The report titled “Myanmar’s Growing Illegal Ivory Trade with China” recounts how Chinese visitors smuggle worked ivory from a border town with Myanmar with little concern of getting caught.

The report by specialists Lucy Vigne and the late Esmond Martin reveals some five towns and cities with 51 shops openly displaying 14, 846 ivory items for sale.

Iain Douglas-Hamilton, Founder of Save the Elephants, has called for more collaboration among countries more so in intelligence gathering to curb the illegal trade.

Though poaching is a vice in Myanmar, Vigne says the country also provides an unchecked conduit for illegal African ivory carved in the region to be smuggled into China, in violation of international law.

“The authorities are not deterring ivory smugglers and trade in ivory and other endangered wildlife products that is running riot to meet continued Chinese demand,” says Vigne, the lead author of the report.

Traders reported that at least 90 per cent of buyers were Chinese wishing to smuggle the ivory home.

In Vietnam, it is estimated at 75 per cent.

On January 31, Hong Kong voted to ban ivory sales in a landmark move to end the infamous trade in the city.

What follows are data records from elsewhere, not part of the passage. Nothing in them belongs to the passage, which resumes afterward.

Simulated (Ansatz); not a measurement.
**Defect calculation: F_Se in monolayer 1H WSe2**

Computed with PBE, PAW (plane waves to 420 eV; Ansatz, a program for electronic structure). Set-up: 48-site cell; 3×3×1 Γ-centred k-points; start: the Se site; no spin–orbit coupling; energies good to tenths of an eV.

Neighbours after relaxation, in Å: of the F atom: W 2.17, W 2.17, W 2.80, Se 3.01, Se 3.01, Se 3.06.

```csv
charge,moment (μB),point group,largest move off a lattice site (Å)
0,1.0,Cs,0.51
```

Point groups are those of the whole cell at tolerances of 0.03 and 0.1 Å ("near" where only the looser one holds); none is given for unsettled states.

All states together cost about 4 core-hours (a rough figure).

The steps include a ban on trade in hunting trophies and ivory dating from after 1975 when a global treaty regulating the trade took effect.

It would later extend to ivory acquired before 1975 and finally, traders would have to dispose of their stock by 2021.

Poaching in Africa has seen the elephant population fell by 110,000 over the last 10 years to just 415,000, according to the International Union for Conservation of Nature.

Despite an overall fall in poaching, Africa’s elephant population has declined in part because of continued illegal killing, said a report last year by the Convention on International Trade in Endangered Species.